Wil LeVeist, Mennonite Mission Network
Robert Ramseyer helped to establish the Overseas Mission Training Center at AMBS.
Robert Lewis Ramseyer, a renowned missiologist who served three decades as a mission worker in Japan and two decades as a seminary professor, died Apr. 30 in Bluffton, Ohio. He was 86.
Ramseyer was professor emeritus of missions and anthropology at AMBS, where he taught between 1972 and 1996. Ramseyer was a 1950 graduate of Bluffton College (now University), and a 1954 graduate of Mennonite Biblical Seminary in Chicago (now AMBS). He earned an MA from the University of Michigan in Japanese Studies in 1959, and a PhD in Anthropology in 1969.

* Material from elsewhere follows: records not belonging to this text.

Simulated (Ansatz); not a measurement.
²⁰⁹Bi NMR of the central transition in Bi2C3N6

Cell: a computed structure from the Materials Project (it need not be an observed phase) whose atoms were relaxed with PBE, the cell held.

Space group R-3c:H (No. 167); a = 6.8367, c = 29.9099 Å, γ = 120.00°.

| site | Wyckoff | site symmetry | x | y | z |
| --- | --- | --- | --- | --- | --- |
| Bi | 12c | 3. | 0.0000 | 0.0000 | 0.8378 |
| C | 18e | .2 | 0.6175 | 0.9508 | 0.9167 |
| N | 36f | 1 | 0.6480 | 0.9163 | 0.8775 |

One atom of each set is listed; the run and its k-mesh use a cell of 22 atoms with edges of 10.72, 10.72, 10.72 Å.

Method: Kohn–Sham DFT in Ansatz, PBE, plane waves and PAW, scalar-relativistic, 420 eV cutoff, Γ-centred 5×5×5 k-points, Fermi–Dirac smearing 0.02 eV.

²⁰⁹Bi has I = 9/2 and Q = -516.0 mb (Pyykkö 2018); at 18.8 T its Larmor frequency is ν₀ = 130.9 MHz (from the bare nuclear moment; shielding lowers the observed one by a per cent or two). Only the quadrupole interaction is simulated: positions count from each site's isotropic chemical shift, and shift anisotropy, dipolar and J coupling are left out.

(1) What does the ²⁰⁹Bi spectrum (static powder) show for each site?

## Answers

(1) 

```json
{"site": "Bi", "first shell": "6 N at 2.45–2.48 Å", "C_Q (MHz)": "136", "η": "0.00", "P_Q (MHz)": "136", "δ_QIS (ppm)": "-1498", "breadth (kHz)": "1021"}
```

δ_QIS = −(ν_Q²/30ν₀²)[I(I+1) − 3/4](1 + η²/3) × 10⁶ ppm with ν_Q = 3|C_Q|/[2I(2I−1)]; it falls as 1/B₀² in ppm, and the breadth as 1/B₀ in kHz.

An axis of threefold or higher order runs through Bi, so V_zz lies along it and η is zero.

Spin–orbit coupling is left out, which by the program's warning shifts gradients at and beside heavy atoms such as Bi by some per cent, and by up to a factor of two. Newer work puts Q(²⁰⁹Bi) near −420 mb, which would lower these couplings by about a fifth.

Beginning in 1954, Ramseyer, with his wife, Alice Ruth, served in Japan with the General Conference Mennonite Church’s Commission on Overseas Mission (a predecessor agency of Mennonite Mission Network) a few years after the United States dropped nuclear weapons on the Japanese cities of Hiroshima and Nagasaki to end World War II. (Total casualties are estimated at 200,000.) The Ramseyers served in Miyazaki, Nobeoka and Hiroshima. They founded Hiroshima Mennonite Church in 1980 and aided the development of the World Friendship Center in Hiroshima.
“I think that it was very important for them to share the love and peace of Jesus Christ among people who suffered because of the atomic bombing,” wrote Shizuo Tachibana, a member of Hiroshima Mennonite Christ Church, in a tribute letter upon hearing of Ramseyer’s death. “While they were in Hiroshima, they translated a number of books concerning the bombings of Hiroshima and Nagasaki from Japanese into English.” Tachibana wrote that a memorial service for Ramseyer is scheduled at the Hiroshima church on May 15.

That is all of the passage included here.